For many families, where you attend college is a source of pride. Many people attend schools their parents and grandparents attended, and they hope to send their own children to that same campus. And for many people of faith, it’s important to attend a religious school.
But a lawsuit brought by an activist group threatened religious colleges and universities, seeking to strip financial aid from students who attend such schools.
In 2021, the Religious Exemption Accountability Project (known as “REAP”) filed a lawsuit against the U.S. Department of Education. REAP’s lawsuit demanded that the government block students from using federal funds at religious colleges and universities that believe marriage is the union between one man and one woman, that sex is reserved for that union, and that there are meaningful and enduring differences between the sexes.
With the help of Alliance Defending Freedom, three religious institutions took a stand against this threat.
Who are Phoenix Seminary, Corban University, and William Jessup University?
Phoenix Seminary is a theological seminary that prepares and trains young men and women for Christ-centered ministry. Corban University is a private Christian college that seeks “to educate Christians who will make a difference in the world for Jesus Christ.” William Jessup University, another private Christian college, aims “to educate transformational leaders for the glory of God.”
These three schools—along with hundreds of religious colleges and universities nationwide—would have been affected by REAP’s lawsuit, as would the students who attend them. Thankfully, Phoenix Seminary, Corban University, and William Jessup University were not content to sit by and let that happen.
REAP, an LGBT activist group, wanted to prevent students from receiving access to tuition grants, scholarships, and federal financial assistance if they attend schools with long-held beliefs about marriage and human sexuality.
REAP’s lawsuit would have forced religious schools to either abandon their beliefs or lose the many students who rely on federal financial assistance—an impossible choice. And students would have been barred from pursuing a higher education at colleges and universities that share their faith.
But this lawsuit was about more than that.
Ultimately, REAP was claiming that legal protections for religion are unconstitutional in general. In fact, the stated purpose of REAP’s parent organization, SoulForce, is to “Sabotage Christian Supremacy.”
ADF intervened in this lawsuit on behalf of Phoenix Seminary, Corban University, and William Jessup University to defend their constitutional rights, and thankfully, a federal court eventually dismissed REAP’s lawsuit.
In January 2023, a federal district court dismissed the lawsuit, rejecting REAP’s assault on the religious freedom of faith-based educational institutions and their students.
“The court correctly concluded that Title IX’s religious liberty exemption doesn’t violate any of the plaintiffs’ claimed rights,” said ADF Senior Counsel and Vice President of U.S. Litigation David Cortman in response to the news.

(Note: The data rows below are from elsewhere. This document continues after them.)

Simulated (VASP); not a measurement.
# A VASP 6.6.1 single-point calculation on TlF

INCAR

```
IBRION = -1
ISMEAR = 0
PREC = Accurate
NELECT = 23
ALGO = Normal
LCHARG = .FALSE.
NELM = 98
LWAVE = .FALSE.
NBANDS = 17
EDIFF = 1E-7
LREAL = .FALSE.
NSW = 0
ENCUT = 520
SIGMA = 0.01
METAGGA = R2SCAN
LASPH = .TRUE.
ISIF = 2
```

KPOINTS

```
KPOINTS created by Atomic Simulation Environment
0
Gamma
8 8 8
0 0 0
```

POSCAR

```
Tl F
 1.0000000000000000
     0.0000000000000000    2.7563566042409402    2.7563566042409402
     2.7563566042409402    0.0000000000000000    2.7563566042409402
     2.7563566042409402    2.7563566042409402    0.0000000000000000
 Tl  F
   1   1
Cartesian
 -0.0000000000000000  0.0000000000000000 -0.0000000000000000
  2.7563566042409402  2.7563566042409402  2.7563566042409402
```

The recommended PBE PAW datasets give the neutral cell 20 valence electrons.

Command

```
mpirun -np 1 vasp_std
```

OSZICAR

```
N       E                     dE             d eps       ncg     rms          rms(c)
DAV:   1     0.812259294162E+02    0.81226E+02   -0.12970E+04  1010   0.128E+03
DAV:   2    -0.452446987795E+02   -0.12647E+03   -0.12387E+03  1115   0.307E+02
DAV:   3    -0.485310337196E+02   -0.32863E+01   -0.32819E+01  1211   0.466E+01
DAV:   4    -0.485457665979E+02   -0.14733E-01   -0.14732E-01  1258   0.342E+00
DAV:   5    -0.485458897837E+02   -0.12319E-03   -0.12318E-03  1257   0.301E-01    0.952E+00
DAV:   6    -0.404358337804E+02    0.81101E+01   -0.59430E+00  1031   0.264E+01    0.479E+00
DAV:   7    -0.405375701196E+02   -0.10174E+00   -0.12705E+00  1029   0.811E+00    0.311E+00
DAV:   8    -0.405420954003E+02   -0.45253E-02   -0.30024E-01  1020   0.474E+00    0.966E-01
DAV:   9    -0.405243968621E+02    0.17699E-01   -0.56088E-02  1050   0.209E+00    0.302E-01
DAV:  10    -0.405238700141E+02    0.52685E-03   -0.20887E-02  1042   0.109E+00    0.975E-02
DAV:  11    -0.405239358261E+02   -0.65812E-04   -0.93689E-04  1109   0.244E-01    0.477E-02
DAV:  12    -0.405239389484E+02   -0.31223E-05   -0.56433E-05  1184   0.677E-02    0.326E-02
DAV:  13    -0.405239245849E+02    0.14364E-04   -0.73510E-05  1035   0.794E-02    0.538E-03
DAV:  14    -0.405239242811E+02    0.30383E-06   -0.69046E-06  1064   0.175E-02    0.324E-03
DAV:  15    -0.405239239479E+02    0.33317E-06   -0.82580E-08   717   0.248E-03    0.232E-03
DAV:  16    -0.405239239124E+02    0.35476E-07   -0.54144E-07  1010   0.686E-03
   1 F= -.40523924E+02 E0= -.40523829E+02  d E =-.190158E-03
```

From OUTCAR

Our Constitution and multiple federal statutory provisions protect the right of religious people and organizations to exercise their religious beliefs freely. If religious schools don’t have the freedom to operate according to their beliefs and religious students don’t have the freedom to attend a school that shares their beliefs, then that threatens freedom for us all.
- March 2021: REAP filed its lawsuit against the Department of Education.
- April 2021: ADF attorneys filed a motion to intervene in the lawsuit on behalf of Phoenix Seminary, Corban University, and William Jessup University.
- October 2021: A federal district court issued an order allowing the three religious schools to intervene in the lawsuit.
- January 2023: The district court dismissed REAP’s lawsuit, rejecting the activist group’s assault on the rights of faith-based educational institutions.
The bottom line
The government shouldn’t strip students of their financial aid just because they attend a school with widely held religious beliefs.